We have written frequently here about AB5, California’s controversial law that creates an “ABC” test that must be satisfied in order for a worker to be treated as an independent contractor. As we explained here, AB5 codified and expanded the “ABC” test adopted by the California Supreme Court in Dynamex Operations West, Inc. v. Superior Court for determining whether workers in California should be classified as employees or as independent contractors.

While the statute was unambiguously aimed at ride share and food delivery companies that treat drivers as independent contractors, it was broadly written and was passed with little discussion. Confusingly, it contained a mishmash of last-minute exemptions from the “ABC” test that, from a distance, seemed to be based on little more than which industry groups were able to get legislators’ ears in the hours before the statute was passed.

The original exemptions to AB5 extended to doctors, dentists, insurance agents, lawyers, accounts, real estate agents, and hairstylists, among others.

Now, eight months after AB5 went into effect, more industries and occupations have been exempted from AB5.

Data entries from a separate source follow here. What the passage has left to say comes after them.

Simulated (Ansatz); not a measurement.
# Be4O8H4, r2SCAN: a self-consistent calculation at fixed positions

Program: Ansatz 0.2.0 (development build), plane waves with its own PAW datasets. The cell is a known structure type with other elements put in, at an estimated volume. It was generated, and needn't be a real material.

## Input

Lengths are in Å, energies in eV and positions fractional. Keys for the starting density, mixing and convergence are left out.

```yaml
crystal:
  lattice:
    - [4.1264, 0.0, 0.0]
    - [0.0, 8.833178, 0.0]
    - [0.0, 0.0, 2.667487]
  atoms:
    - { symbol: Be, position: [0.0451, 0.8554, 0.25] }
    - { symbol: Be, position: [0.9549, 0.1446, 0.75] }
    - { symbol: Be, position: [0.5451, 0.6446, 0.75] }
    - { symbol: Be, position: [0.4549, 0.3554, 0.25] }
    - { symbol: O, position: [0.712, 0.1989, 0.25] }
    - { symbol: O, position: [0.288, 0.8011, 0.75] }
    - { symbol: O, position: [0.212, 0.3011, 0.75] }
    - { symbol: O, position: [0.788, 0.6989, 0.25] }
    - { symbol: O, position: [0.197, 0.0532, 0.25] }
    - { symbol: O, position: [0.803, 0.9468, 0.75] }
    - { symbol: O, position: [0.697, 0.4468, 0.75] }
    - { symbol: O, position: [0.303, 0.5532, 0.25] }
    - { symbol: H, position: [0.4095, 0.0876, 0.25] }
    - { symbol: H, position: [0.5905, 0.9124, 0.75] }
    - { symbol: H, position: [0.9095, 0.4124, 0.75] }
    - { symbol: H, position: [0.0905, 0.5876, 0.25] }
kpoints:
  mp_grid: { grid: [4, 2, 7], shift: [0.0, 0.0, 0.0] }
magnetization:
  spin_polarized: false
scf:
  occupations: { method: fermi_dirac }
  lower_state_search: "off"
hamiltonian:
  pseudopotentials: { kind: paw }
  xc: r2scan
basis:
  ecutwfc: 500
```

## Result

On September 4, 2020, Governor Gavin Newsom signed AB 2257, which immediately exempts the following professions from the ambit of AB5:

  • Fine artists
  • Freelance writers
  • Still photographers
  • Photojournalists
  • Freelance editors
  • Newspaper cartoonists
  • Translators
  • Copy Editors
  • Producers
  • Cartographers
  • Musicians with single-engagement live performances
  • Musicians involved in sound recordings or musical compositions
  • Insurance inspectors
  • Real estate appraisers
  • Manufactured housing salespersons
  • Youth sports coaches
  • Landscape architects
  • Professional foresters

These new exemptions may be just the start of amendments to AB5 that will carve out other industries and occupations.

And while it seems highly unlikely that AB5 will be amended to exempt ride share and food delivery companies from the “ABC” test, California voters will decide that themselves in November when they vote on Proposition 22, which would exempt those companies.